Originally appeared on ImWithFred.com
You’ve probably never heard of Rebecca Nurse, but bear with me for a moment. Nurse arrived in Salem, Massachusetts in 1640. There, despite being known as a woman of virtue and piety, she was accused of being a witch. On July 19, 1692, she was hanged.
Now almost 315 years to the day later, one of Nurse’s descendants is suffering through a witch hunt of a more modern variety. I’m talking about Judge Leslie Southwick, whose nomination to the long-standing vacancy on the United States Court of Appeals for the Fifth Circuit is being thwarted by Senate Democrats.
Sadly, Judge Southwick is just the latest in a long line of nominees for that bench to be delayed. President Bush’s previous two nominees, Charles Pickering in 2004 and then Michael Wallace in 2006, were likewise filibustered by Senate Democrats. Some might think that seat cursed. In reality, it’s just Democrats playing their usual partisan games with a Republican President’s judicial nominations.
We saw this one coming, of course. Earlier this summer, Sen. Charles Schumer (D-NY) announced to liberal lawyers at the American Constitution Society: “I will recommend to my colleagues that we should not confirm a Supreme Court nominee except in extraordinary circumstances.” Evidently, Sen. Schumer’s promise is now his party’s standard operating procedure for any and all Bush Administration judicial nominations.
From the beginning of his Administration, President Bush was committed to appointing judges who understand the appropriate limits on their role and seek to interpret the law as written by Congress — rather than revising it to achieve their own preferred goals. Too many Democrats, though, prefer judges who, under the guise of interpreting the Constitution, will impose their policy preferences on the citizenry.
These are two very different notions of the appropriate role of judges. On this issue, I stand with the President, along with the kinds of judges he appoints, like Chief Justice John Roberts and Justice Samuel Alito (both of whom, I’d note are now facing political scrutiny from the Senate Judiciary Committee). The battle for the courts is one that liberals take seriously, and they use every legislative and procedural arrow in their quiver to win — even if it means tearing down good people to achieve their aims.
Judge Southwick’s a good example. His opponents do not question Judge Southwick’s qualifications to sit on the federal appeals court. Indeed, they cannot. Judge Southwick served on the Mississippi Court of Appeals from that court’s very inception in January 1995 through December 2006. Prior to serving as Deputy Assistant Attorney General for the U.S. Department of Justice’s Civil Division, from 1989 to 1993, he was in a general civil private practice for 12 years. He’s taught law as an adjunct professor at Mississippi College School of Law since 1998. He’s also served his country in Iraq, fulfilling his National Guard duty as Deputy Staff Judge Advocate from August 2004 to July 2005, and then as Staff Judge Advocate until January 2006. Even the American Bar Association, which often treats conservative judicial nominees unfairly, unanimously gave Judge Southwick the institution’s highest possible rating.

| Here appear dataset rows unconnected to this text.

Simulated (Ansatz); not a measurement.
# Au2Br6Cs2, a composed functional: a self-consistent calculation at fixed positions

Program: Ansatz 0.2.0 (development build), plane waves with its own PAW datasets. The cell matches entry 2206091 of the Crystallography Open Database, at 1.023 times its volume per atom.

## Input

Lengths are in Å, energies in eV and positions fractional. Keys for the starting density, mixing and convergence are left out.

So rather than assail Judge Southwick’s legal competency, Senate Democrats, led primarily by Sen. Dick Durbin (D-IL), are instead attacking Judge Southwick’s character. Ignoring his volunteer work with Habitat for Humanity since 1993 and the time he spent as a board member and president of a local Jackson, Miss., charitable organization, Senate Democrats claim that Judge Southwick is racist and anti-homosexual.
The evidence against Judge Southwick? Two decisions he joined while sitting on the Mississippi Court of Appeals. Two, and only two, out of the more than 7,000 cases Judge Southwick heard, and in both of these instances, Judge Southwick had no hand in the writing of the rulings.
Judge Southwick’s reward for being a qualified judge, and by all accounts a good citizen, is a Senatorial inquisition meant to besmirch his professional and personal reputation. No wonder it gets harder and harder to attract good people to serve in important public positions.
Judge Southwick should be confirmed.